Last year I had decided I needed to read more female science fiction, spending the last months of year reading and rereading some writers I had neglected for too long, like Lois McMaster Bujold, C. J. Cherryh and Mary Gentle. This year I want to do this more systematically. I’ve therefore picked a list of twelve science fiction and fantasy books written by women that I pledged myself to read this year, one each month. These won’t be the only female written books I’ll read this year of course. but mainly serve as a incentive for me to actually read some books I’ve left on the shelves for too long.
January: The Left Hand of Darkness — Ursula LeGuin
This is not a feminist science fiction novel. It’s a novel about gender and gender expectations and the role our assumptions of having two separate sexes each with their own character, strength and weakness play in our societies, but it’s not feminist, unless every book about gender is by definition feminist.
February: Bold as Love — Gwyneth Jones
At first glance Bold as Love looked like a late and out of date example of New Wave nihilism, but thinking about it when reading it I realised that instead it mirrors the anxieties of late nineties Britain, when the optimism of early New Labour had long since vanished, the country resigned to being rundown and slightly shit, but still with a bit of the glamour of Cool Britannia left, that idea that rock bands could influence politics by rubbing shoulders with the politicians.
March: The Female Man — Joanna Russ
The Female Man is a tough book, but not a hard book to read. Joanna Russ is a brilliant writer and everything in here sparkles; at times you can only sit there open mouthed with awe. It’s a tough book because of the raw anger Russ has put in it.
April: China Mountain Zhang — Maureen McHugh
China Mountain Zhang is not just a good first novel, it’s a good novel period. What strikes me most looking back on it is the sheer ambition of Maureen McHugh to write such a kitchen sink, slice of life story in a genre not know for its patience with that sort of thing.

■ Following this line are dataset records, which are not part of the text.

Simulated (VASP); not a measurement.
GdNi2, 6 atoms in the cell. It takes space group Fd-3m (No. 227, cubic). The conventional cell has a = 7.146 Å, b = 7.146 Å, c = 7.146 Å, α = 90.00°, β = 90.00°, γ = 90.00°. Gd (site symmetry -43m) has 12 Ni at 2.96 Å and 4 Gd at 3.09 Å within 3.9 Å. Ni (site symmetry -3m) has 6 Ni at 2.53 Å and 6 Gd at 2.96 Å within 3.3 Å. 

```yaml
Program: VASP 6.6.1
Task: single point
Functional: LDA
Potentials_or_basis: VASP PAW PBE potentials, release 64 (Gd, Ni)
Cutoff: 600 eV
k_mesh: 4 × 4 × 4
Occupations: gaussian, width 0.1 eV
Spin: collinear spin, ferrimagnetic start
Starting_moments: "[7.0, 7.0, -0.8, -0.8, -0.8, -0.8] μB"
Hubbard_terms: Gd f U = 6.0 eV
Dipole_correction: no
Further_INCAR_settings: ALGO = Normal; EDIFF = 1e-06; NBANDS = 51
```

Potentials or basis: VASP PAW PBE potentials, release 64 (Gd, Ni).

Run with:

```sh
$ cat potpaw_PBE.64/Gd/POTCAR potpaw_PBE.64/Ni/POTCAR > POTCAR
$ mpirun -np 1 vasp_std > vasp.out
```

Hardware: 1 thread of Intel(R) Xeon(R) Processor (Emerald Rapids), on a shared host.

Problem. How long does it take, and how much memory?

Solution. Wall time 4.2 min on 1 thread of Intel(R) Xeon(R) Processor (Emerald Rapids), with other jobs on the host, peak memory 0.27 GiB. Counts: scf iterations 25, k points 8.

May: Foreigner — C. J. Cherryh
Yet, once you’ve read a few of her novels, you discover that there is one narrative trick all her stories have in common, no matter what the setting or the plot is. What she likes to do is to take her protagonists out of their comfort zone, get them at their most vulnerable and then put the pressure on.
June: The Halfling and Other Stories — Leigh Brackett
As a genre planetary romance has always been a bit dodgy, an evolutionary offshoot of the Africa adventure story, with a lot of the same racist and colonial assumptions build in. So you have cringing Gandymedian natives, mysterious jungles and alien drums, crazed halfbreeds and all those other tropes recycled from Tarzan.
July: A Point of Honor — Dorothy J. Heydt
A Point of Honor is an enjoyable, light adventure science fiction story that sadly did not get the readership it deserved,
August: Golden Witchbreed — Mary Gentle
It was the beautiful Rowena cover that got my attention, a long long time ago when I was browsing the English shelves at my hometown’s library. Showing a blonde woman in jeans and fur cape, armed with a stave and linking fingers with an obviously alien six fingered man, two swords at his side. That intriqued me, it promised both adventure and romance and it got me to pick up the book and that was how I got to know Mary Gentle.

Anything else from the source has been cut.